GR 218304; (December, 2020) (Digest)
G.R. No. 218304, December 09, 2020
Ninia P. Lumauan, Petitioner, vs. Commission on Audit, Respondent.
FACTS
Petitioner Ninia P. Lumauan was the Acting General Manager of the Metropolitan Tuguegarao Water District (MTWD), a government-owned and controlled corporation. In 2009, the MTWD Board of Directors issued resolutions approving the payment of accrued Cost of Living Allowance (COLA) to qualified employees for calendar years 1992 to 1997, totaling P1,689,750.00. After post-audit, the Supervising Auditor and Audit Team Leader issued a Notice of Disallowance, disallowing the payment for lack of legal basis, as COLA was deemed integrated into the basic salary pursuant to Section 12 of Republic Act No. 6758 (the Compensation and Position Classification Act of 1989) and DBM Corporate Compensation Circular No. 10. The notice held petitioner, the Division Manager-Administrative, the Cashier, and the employee-payees liable.

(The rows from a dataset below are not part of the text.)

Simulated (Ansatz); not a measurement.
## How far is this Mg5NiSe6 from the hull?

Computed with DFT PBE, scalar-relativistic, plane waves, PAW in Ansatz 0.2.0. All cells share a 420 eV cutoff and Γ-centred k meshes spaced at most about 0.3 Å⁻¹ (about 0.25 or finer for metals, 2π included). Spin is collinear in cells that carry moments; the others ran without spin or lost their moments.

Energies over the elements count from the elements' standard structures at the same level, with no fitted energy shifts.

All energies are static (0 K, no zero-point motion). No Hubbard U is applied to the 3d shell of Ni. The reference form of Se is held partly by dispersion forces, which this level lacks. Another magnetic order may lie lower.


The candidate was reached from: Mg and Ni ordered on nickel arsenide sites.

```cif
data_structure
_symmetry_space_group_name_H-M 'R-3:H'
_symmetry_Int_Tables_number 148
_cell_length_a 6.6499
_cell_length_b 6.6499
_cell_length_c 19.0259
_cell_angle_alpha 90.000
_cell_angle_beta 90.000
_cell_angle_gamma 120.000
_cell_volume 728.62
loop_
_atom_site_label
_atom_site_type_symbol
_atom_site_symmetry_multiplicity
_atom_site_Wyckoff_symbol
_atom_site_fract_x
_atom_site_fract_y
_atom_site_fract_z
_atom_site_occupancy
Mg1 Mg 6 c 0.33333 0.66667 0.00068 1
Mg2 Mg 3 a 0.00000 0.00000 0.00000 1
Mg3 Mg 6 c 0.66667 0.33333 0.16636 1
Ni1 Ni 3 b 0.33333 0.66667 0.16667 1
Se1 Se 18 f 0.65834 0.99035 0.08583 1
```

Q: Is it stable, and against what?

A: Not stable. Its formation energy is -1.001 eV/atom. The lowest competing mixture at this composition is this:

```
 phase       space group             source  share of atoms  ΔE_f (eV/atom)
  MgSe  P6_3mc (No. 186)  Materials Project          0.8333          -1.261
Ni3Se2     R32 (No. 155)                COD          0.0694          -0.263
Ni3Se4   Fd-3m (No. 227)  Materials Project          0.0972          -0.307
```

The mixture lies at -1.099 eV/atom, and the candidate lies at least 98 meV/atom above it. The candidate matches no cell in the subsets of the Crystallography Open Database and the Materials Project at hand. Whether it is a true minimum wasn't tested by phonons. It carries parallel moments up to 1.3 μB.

Petitioner appealed to the COA Regional Director, citing the case of Philippine Ports Authority Employees Hired After July 1, 1989 v. Commission on Audit. The Regional Director denied the appeal, affirming the disallowance on the ground that COLA was integrated and its payment prohibited, and found the defense of good faith meritless. Petitioner then elevated the matter to the COA Commission Proper (COA-CP).
The COA-CP, in its June 4, 2014 Decision, denied the appeal for being filed late and for lack of merit. It ruled the disallowance had become final and executory as the Appeal Memorandum was filed 12 days after receipt of the Regional Director’s Decision. On the merits, it affirmed that COLA payment was prohibited due to integration and that recipients were obliged to return the amounts under the principle of solutio indebiti. A Motion for Reconsideration was denied. Petitioner then filed a Petition for Certiorari before the Supreme Court.
ISSUE
Whether the Commission on Audit committed grave abuse of discretion in disallowing the payment of COLA for calendar years 1992-1997 to the employees of MTWD.
RULING
The Supreme Court denied the petition, finding no grave abuse of discretion by the COA.
1. On the Timeliness of the Appeal: The Court found that the COA-CP erred in ruling the appeal was filed late. Evidence (Registry Receipt, Appeal Memorandum statement, and stamp of receipt) showed the Appeal Memorandum was filed by registered mail on November 25, 2011, the same day the Regional Director’s Decision was received. Therefore, the appeal was timely filed.
2. On the Validity of the Disallowance: The Court upheld the disallowance as correct and proper.
Legal Basis: The grant of accrued COLA for 1992-1997 was correctly disallowed. Citing Torcuator v. Commission on Audit*, the Court reiterated that Section 12 of R.A. No. 6758 standardized salaries and deemed all allowances, except those specifically enumerated, integrated into the basic salary. COLA is among the integrated allowances. This provision is self-executing; the absence of a DBM issuance does not affect its validity.
Application to the Case: The Court rejected petitioner’s reliance on Metropolitan Waterworks and Sewerage System v. Bautista*. It emphasized that the general rule under R.A. No. 6758 is the integration of allowances like COLA. Any exemption or authorization for continued payment must be explicit. The MTWD Board Resolutions authorizing payment did not constitute the required explicit legal basis to exempt the allowance from integration. Therefore, the payment lacked legal authority.
* Liability for Refund: The Court affirmed that all payees (the approving officers and the recipient employees) are liable to refund the disallowed amounts. The defense of good faith was unavailing. Citing Madera v. Commission on Audit, the Court applied the principle of solutio indebiti. Recipients are obliged to return what they received without a valid legal basis. The approving officers, having authorized an illegal payment, are solidarily liable. The Court noted that while the petition primarily questioned the disallowance’s validity, the liability of the payees follows as a necessary consequence.
In conclusion, while the COA-CP erred on the procedural issue of timeliness, its substantive ruling to sustain the disallowance was legally sound. The payment of accrued COLA was correctly disallowed for lack of legal basis, and the liability to refund stands.